Wolf Records’ outstanding new release From Hill Country Blues to Mississippi Delta Man was born in 2018 when Nicola and Hannes Foterbauer traveled to the United States. The duo visited Mississppi with the intent of recording local blues artists. One musician chosen for the project was Pontotoc, Mississippi’s Terry “Harmonica’ Bean. With the help of Living Blues editor, Brett Bonnet the Folterbauer´s were able to contact Bean and Clarksdale-based James “Super Chikan” Johnson. The Folterbauers proceeded to record each musician at his respective home. The result is a collection of beautifully unadorned performances that are far more spontaneous and free flowing than anything produced in a bigname studio. The contrast between Bean’s and Johnson’s styles makes for compelling listening. Of the two musicians, Johnson is the more extraverted performer. Like his stunning handmade guitars. Johnson’s music is colorful and meant to draw a crowd. Tracks like Tin Top Shack and Wavy Thoughts showcase Johnson’s warm vocals and a seamless mix of chords and slide guitar licks. Johnson’s Tribute to Jonny Reed features a dead on impression of the late Reed’s vocal style that manages to be both playful and reverent at the sane time. Hug Me, Don’t Bug Me (Drugs is Already Bugging Me) contains some of Johnson’s most impressive fretwork. He transitions effortlessly from floating chords to deft single note runs.
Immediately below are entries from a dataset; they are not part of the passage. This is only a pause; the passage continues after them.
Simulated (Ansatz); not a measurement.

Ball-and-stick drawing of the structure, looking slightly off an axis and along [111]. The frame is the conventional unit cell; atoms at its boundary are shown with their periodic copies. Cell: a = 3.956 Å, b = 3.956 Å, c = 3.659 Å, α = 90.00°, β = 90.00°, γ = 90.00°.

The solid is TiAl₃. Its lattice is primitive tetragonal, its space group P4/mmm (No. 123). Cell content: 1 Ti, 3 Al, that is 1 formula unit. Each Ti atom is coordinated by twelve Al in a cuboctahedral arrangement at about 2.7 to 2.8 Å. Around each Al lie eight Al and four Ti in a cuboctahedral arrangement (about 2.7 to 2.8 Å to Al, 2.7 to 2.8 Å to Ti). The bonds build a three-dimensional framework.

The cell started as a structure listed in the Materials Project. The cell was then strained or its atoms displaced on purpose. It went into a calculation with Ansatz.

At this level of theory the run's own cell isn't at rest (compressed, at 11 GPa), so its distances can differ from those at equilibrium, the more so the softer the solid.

In true Hill Country tradition, Bean’s style of blues is dark and mesmerizing. On Leaving Blues, Bean’s sparse guitar riffs and piercing harmonica cast a spell. Where Johnson is squarely focused on playing to the listener. Bean’s rough vocals and propulsive guitar rlythms sound as if he’s exorcising a few personal demons through music. The tempo slows on Mississippi Walking Blues, but the smoky Juke Joint atmosphere is as thick as ever. Even with minimal amplification, Bean´s biting guitar tone will give listeners goosebumps.
Wolf Records deserves much respect for presenting the music of two underappreciated bluesmen in a setting that’s natural and free of gratuitous overproduction. From Hill Country Blues to Mississippi Delta Blurs presents the blues as it is still played. and lived. in Mississippi today.